Second, I memorized and studied by repetition. I tried to learn things by reading and rereading my notes or texts. You might do try to learn things by making flashcards or recordings that you review repeatedly. Either way, that’s the hard way. The easy way to memorize that knowledge is by doing something with it. Teach it to someone else. Repackage it as an infographic or skit. Make a crazy story or mnemonic with it. Spray paint it on the wall of the police station. These are all ways of learning that are much more effective than repetition. Although that last one might have other drawbacks, and could result in a lot of time alone in a jail cell with a guy named “Three-finger Sal.” See my ebook, Secrets Smart Students Know, or free video for more on avoiding this study mistake.
Third, I didn’t get help often enough. Note: this particular mistake seems mostly to afflict those of us with Y-chromosomes. I don’t know about you, but I hated asking for help in college. I hated it like Barbies hate firecrackers. Like nudists hate splinters. Like babies hate doctors in clown outfits. I wouldn’t go to the prof’s office hours. I wouldn’t go to tutoring. I wouldn’t even check the interwebs–the lovely, lovely, interwebs. If I had trouble, I muscled through it. That’s what Ron Swanson would do. And sometimes that strategy pays off. But often it just wastes time; time you could spend waxing your mustache, building suspension bridges, or eating fried pig. So go get help sooner rather than later. Chances are there is a better explanation of that tough topic online or at your local tutoring service than the one your professor provided. And face it; you’ll never be as manly as Ron Swanson anyway. Or Ron Burgundy. Sigh.

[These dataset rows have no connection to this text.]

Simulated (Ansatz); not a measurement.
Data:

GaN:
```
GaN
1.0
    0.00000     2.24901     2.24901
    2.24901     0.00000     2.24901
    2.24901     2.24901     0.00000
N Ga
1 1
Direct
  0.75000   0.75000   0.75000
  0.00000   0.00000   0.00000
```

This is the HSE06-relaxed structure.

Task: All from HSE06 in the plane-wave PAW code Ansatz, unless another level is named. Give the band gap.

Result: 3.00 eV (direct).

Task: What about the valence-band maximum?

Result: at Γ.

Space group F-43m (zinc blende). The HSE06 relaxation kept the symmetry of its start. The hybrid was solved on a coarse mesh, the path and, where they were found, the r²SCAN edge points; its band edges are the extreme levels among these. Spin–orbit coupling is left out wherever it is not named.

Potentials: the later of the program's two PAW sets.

Number Four. I didn’t read the text before the class. I went to class and suffered through my professors’ long-winded, ummm-filled, rabbit-trailed, half-mumbled diatribes. I only read the text much later, when I could avoid it no longer. That was unfortunate, because the text was almost always better organized than the professor’s lecture. It was also free of “ummms,” “uhhhs,” and other verbal place-holders. And it never wasted my time with asides on the faculty club’s unsatisfactory rendition of braised beef tips. If I had read the text first and taken notes from that, I could have used the book as my guide to make sense of the prof’s ramblings.
Finally, I didn’t plan my semester. I was a free spirit. I took life as it came. Zippity-doo-dah. Planning–thought I–is for those who are slaves to schedules. Planning is for those who prefer safety over spontaneity. Planning is for accountants, pizza delivery personnel, and people who enjoy 3-D jigsaw puzzles. I was a fool. I suffered for my foolishness, usually around the end of the semester when I had two papers, a research project, and three finals all come due on the same day. I. suffered. I could have avoided the pain with two simple tools. Two simple tools would have gotten me better grades, more free time, and the slumber of the blissfully unstressed. The first tool is a calendar. The second? A daily to-do list. Find out more here.
So avoid the mistakes most college students make. Plan your semester and your week. Read and take notes on your main texts before class. Get help from buddies, tutors, the internet, and your prof. Learn by working with the information rather than reviewing it over and over. And study in shorter more frequent bursts. If you avoid those common study mistakes, everything will go better. Bluebirds will sing as you walk by. Small woodland creatures will dress you each morning. Professors will bow to you in the hallowed halls of academia. And your grades will bring a tear of joy to your mother’s eye.